Would that work? Is there a better way to do this? Again, the goal is to not have disruption due to BGP route convergence when one peer drops, because I'm shuffling traffic away before the drop.


P.S.: Bonus points - how do I script that (or whatever alternative), if I even can? If I know that the window is from 1am to 3am, I could automatically do the "config bgp neigh..." thing at 12:30am, and re-set it at 4:00am and never lose any sleep 🙂

9 replies

Userlevel 7

you're adding a lot of times your own AS, hopefully not as much as what did crash the internet in the past years.

AS-Prepend will influence the traffic coming into your AS.
For the traffic going out of your AS, you want to modify local-pref.

Is that going to be applied to a full view (your main feed) or for some routes? 3mn convergence is for a full view failover.

You can easily script your CLI commands and have them launched by UPM timer.

What EXOS version do you use?
Userlevel 5
That sounds as if my policy should do what I want it to do - thanks!

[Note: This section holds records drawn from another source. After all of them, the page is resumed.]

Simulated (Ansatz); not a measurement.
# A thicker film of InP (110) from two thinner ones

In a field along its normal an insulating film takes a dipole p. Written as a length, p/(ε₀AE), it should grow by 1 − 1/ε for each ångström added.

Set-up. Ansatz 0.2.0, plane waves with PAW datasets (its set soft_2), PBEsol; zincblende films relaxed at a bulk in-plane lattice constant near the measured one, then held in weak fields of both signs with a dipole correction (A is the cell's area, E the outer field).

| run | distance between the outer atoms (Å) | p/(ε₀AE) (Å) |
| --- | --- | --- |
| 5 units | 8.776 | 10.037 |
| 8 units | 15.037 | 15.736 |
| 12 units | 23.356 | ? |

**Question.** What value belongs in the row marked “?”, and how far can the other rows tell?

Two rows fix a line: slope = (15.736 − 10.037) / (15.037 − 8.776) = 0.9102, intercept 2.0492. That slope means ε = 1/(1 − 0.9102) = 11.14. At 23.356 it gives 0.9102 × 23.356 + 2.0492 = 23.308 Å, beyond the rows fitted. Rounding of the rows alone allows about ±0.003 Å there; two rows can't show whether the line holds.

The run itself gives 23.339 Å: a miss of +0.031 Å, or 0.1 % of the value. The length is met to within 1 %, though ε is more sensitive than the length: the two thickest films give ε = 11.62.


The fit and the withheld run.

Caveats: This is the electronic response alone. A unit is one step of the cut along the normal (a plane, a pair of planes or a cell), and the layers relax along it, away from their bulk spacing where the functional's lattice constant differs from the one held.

I'm using 15.3 in one location, and 15.5 in another - and I may have been exaggerating the prepends. Past experience on my Cisco routers (which we'll eventually phase out) has shown that 3-4 path prepends are enough to kill inbound traffic from that provider and force the world through the others. Interestingly enough that has also throttled outbound traffic through that neighbor, but I'm not clear why.

Changing local-pref doesn't seem to be much of an option, as I'd have to disable bgp to change it. It also seems that I can't put that preference in on a per-neighbor basis. I think if I need to mess with outbound paths (to move things away from a neighbor), I could probably prepend their BGP path similarly with an "as-path '123 123 123' " where "123" is that neighbor's ASN. I'd just do it as a "route-policy in".

Thanks for the answer!
Userlevel 7

from my experience, the average AS-Path length is 4-5. So adding 3 times your AS should have a strong enough "impact".

For local-pref, you have a knob in CLI to change it globally, and it requires to disable BGP first, right. However you can create policies to set a given local-pref per prefix.
Userlevel 3
Bear in mind that whether you prepend once, or 20 times, another ISP can be using local-pref to select what you consider the 'bad' route. This is particularly the case for other customers of your direct transit provider - as if I am an ISP and you are my customer, I will always prefer the direct connection I'm selling you over a peer or other connection. Some ISPs allow you to use communities to perform traffic engineering to limit the way they propagate routes you're announcing to them, but that is getting a bit complex for your use case I think.

The way we tend to do this is either: (a) configure the peering session to announce zero routes, and accept no routes from the peer, around 30 minutes before any maintenance; or (b) simply shut down the session cleanly before any work starts.

Whatever you do, you are going to cause some recalculation - the important part is that when a BGP peering is closed gracefully (ie: by one end shutting it down), there are no issues with hold timers needing to expire and the routers at both ends will be able to send withdrawals of any routes learned via the peer immediately.

How many routes are you getting from your providers (and how many do you announce)? Is it a lot (I hope not a full table on an X480!) - If so, the use of 'don't announce anything / don't accept anything' policy before maintenance may work well. If you only have a default route, then cleanly closing the session should work ok.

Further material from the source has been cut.